Friday, March 4, 2011

Inauguration Day 1933

From the second one in 1793 until 1933, the presidential inaugurals, at least those which followed an election, were held on March 4. The last one held on that date was the day the "only thing we have to fear is fear itself" speech was delivered by our greatest president, Franklin Delano Roosevelt.

The speech is worth listening to and reading in its entirety.

Beyond the phrase that has resounded through the years, though, remain large segments which bear repetition today. Such as:



Nature still offers her bounty and human efforts have multiplied it. Plenty is at our doorstep, but a generous use of it languishes in the very sight of the supply.

Primarily, this is because the rulers of the exchange of mankind's goods have failed, through their own stubbornness and their own incompetence, have admitted their failure, and have abdicated. Practices of the unscrupulous money changers stand indicted in the court of public opinion, rejected by the hearts and minds of men.


and

They [who] only know the rules of a generation of self-seekers....have no vision, and when there is no vision the people perish.


and, of course:

This Nation is asking for action, and action now.

Our greatest primary task is to put people to work. This is no unsolvable problem if we face it wisely and courageously. It can be accomplished in part by direct recruiting by the Government itself, treating the task as we would treat the emergency of a war, but at the same time, through this employment, accomplishing great -- greatly needed projects to stimulate and reorganize the use of our great natural resources.


Of course...

in our progress towards a resumption of work, we require two safeguards against a return of the evils of the old order. There must be a strict supervision of all banking and credits and investments.

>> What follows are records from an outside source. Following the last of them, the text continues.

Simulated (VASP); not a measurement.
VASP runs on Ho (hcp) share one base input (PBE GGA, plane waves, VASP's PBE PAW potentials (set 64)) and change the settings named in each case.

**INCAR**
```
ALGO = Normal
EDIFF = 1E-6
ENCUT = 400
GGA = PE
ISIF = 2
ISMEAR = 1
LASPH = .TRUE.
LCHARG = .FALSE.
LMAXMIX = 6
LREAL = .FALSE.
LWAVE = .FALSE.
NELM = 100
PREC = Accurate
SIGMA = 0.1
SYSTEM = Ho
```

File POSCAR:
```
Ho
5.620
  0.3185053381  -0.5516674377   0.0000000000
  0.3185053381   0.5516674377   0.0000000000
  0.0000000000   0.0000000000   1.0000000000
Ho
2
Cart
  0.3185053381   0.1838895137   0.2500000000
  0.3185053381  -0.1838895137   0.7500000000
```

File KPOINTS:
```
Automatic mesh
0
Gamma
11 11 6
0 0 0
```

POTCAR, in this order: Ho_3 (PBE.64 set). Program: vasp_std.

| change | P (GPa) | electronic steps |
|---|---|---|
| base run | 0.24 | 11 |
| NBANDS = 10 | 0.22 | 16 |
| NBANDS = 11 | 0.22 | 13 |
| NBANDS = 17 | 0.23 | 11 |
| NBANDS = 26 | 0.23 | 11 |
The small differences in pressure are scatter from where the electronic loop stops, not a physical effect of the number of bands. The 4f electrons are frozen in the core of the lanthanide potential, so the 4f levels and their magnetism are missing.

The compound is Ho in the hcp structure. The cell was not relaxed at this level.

And, then, the great point, lost to so many in the Republican party then, and today:

If I read the temper of our people correctly, we now realize, as we have never realized before, our interdependence on each other; that we can not merely take, but we must give as well; that if we are to go forward, we must move as a trained and loyal army willing to sacrifice for the good of a common discipline, because without such discipline no progress can be made, no leadership becomes effective.

We are, I know, ready and willing to submit our lives and our property to such discipline, because it makes possible a leadership which aims at the larger good. This, I propose to offer, pledging that the larger purposes will bind upon us, bind upon us all as a sacred obligation with a unity of duty hitherto evoked only in times of armed strife.


It is hard to imagine that President Roosevelt would believe that seventy-eight years later, we would need the same lessons to be taught, and the same exhortations to be made.